Sacking Xabi Alonso could prove costly for Real Madrid

In Madrid, the usual script plays out again: Real publicly praises someone, and not long after removes that person from the project. Official statements use the gentle phrase “by mutual agreement,” but inside the club it feels like the decision had long been made—they were simply waiting for a convenient pretext. This is reported by euro-football.ru reports .
And the pretext was found: the Spanish Super Cup final was held in Saudi Arabia, and Barcelona won 3–2. The match looked dull and still unfinished for Real. In Madrid, after such an El Clásico, a coach isn’t given time to analyze mistakes—he’s shown the door immediately. Losing to Barça here is not treated as a routine defeat, but almost like a public verdict.

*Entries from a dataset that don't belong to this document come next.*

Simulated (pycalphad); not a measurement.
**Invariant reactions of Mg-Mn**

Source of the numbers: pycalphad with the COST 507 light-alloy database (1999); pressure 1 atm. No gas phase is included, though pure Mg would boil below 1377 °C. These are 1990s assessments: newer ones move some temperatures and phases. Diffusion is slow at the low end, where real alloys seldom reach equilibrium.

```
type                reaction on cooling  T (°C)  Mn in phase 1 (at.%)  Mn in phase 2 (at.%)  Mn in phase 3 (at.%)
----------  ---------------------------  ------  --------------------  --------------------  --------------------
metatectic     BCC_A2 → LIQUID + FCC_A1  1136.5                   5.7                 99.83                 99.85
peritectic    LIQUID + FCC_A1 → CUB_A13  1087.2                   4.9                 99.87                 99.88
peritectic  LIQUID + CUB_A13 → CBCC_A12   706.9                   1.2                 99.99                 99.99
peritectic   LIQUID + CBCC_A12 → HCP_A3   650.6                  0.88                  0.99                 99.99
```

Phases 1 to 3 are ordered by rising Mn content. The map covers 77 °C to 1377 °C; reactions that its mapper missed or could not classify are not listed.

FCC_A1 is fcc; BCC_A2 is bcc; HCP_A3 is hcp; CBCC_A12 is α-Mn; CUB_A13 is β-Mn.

Xabi Alonso left his post a little over seven months after being appointed. The Basque coach’s record isn’t bad: only six losses in 34 matches. Those numbers may not look disastrous for Real, but the club’s main metric isn’t the table—it’s the sense of control and command. It felt as if Alonso was trying to conduct the team, while the “orchestra” kept playing its old hits out of habit.
The media are writing about tension in the dressing room and internal conflicts. In other words, Real once again showed that in this club, the status of stars often outweighs consistency of ideas. If the leaders don’t buy into the concept, the coach is usually the first to go.
The most interesting point in this story isn’t the dismissal itself, but the choice of successor. Real didn’t call in a big-name “savior”; instead, they appointed Álvaro Arbeloa, a product of the club’s own hierarchy. He has worked in the academy since 2020 and recently coached Castilla.
So the club is relying not on a ready-made super coach, but on “one of their own.” This suggests that for Florentino Pérez, the priority right now is not to announce a “new era” with new slogans, but to preserve the system’s controllability and loyalty.
This raises an unpleasant but necessary question: why are Real changing coaches again when the season hasn’t collapsed and the gap in the league doesn’t look catastrophic?
The answer is simple: at this club, the coach often doesn’t build a system. He serves an environment where instant superiority is expected. If that superiority disappears even for one night, “the system” is dismissed as a boring excuse, and the coach becomes a convenient lightning rod.
After the Super Cup final, Alonso spoke about injuries and physical condition. Yes, injuries affect stability, but Real’s problem lies elsewhere: such explanations sound like “analysis” only when you win. Especially after losing to Barça, they are taken as weakness. Then Madrid’s classic mechanism kicks in: if the team has no clear identity, it means there is no coach.
In reality, an identity doesn’t emerge from swapping names. It forms when a club can stick with its decisions for longer than a single emotional cycle.
Now Arbeloa will take charge of a trial match in the Copa del Rey on 14 January. For Madrid, it’s the usual “instant verdict” test: if Real win comfortably, everyone will write about the “right shake-up”; if the game is tough, whispers of “not good enough” will start immediately. Yet the level is the same—there are simply fewer excuses this time, because the club itself made a short-term choice.
That’s why the main question isn’t why Alonso left—that has already been officially confirmed. The key issue is whether anyone at Real will admit out loud that without a system there will be neither a coach nor a future. Otherwise, the next specialist will arrive as a “reformer” and leave as a “temporary patch.” And that, ironically, doesn’t fit the “royal standard” at all.